Police Searching for ‘Disinformation’ Suspects Over Fake Tape

Police are looking for the people responsible for creating and posting online an audio clip in which Prime Minister Hun Sen appeared to admit his party had lost last month’s national election, an official said Wednesday.

In a clip posted on Facebook, Mr. Hun Sen is heard saying, “The CPP has lost the election,” and calling for low-level officials to take note of that fact.

The ruling CPP on Tuesday called for whoever made the tape—an edited portion of a speech in May in which Mr. Hun Sen quoted opposition candidate Prince Sisowath Thomico at length—to be punished.

Lieutenant General Khieu Sopheak, spokesman for the Interior Ministry, said that although no official complaint had been filed, an investigation was underway.

“There is an investigation into this,” he said, declining to say how police would go about finding the makers of the recording, which appears to have been removed from the Internet.
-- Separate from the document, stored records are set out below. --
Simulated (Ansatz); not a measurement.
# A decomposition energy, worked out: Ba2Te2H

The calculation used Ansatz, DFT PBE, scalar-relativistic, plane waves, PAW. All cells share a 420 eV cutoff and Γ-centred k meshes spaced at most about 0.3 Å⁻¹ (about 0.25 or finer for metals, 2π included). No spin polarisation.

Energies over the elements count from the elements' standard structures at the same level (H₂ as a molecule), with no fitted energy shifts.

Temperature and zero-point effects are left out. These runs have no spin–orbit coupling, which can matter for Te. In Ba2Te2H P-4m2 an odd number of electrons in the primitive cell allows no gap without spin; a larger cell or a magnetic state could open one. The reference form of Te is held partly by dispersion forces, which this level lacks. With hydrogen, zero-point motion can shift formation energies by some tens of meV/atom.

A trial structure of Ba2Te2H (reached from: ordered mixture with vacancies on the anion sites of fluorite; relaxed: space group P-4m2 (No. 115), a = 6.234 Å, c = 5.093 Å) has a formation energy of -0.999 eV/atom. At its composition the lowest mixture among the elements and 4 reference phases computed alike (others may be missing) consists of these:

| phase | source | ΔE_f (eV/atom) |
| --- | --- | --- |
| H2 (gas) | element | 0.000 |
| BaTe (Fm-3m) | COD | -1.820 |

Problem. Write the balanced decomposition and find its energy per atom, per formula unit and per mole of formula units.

“Only the expert investigators know [their methods],” he said.

Lt. Gen. Sopheak said the act fell under disinformation in the law.

“Cambodia doesn’t have a law about social media and Facebook,” he said.

Sok Sam Oeun, a lawyer and executive director of legal aid group the Cambodian Defenders Project, said a disinformation charge could be brought if someone’s reputation has been damaged by a false statement.

However, he said text accompanying the clip may be required in order to incriminate the producers of the tape, since its contents were a genuine recording.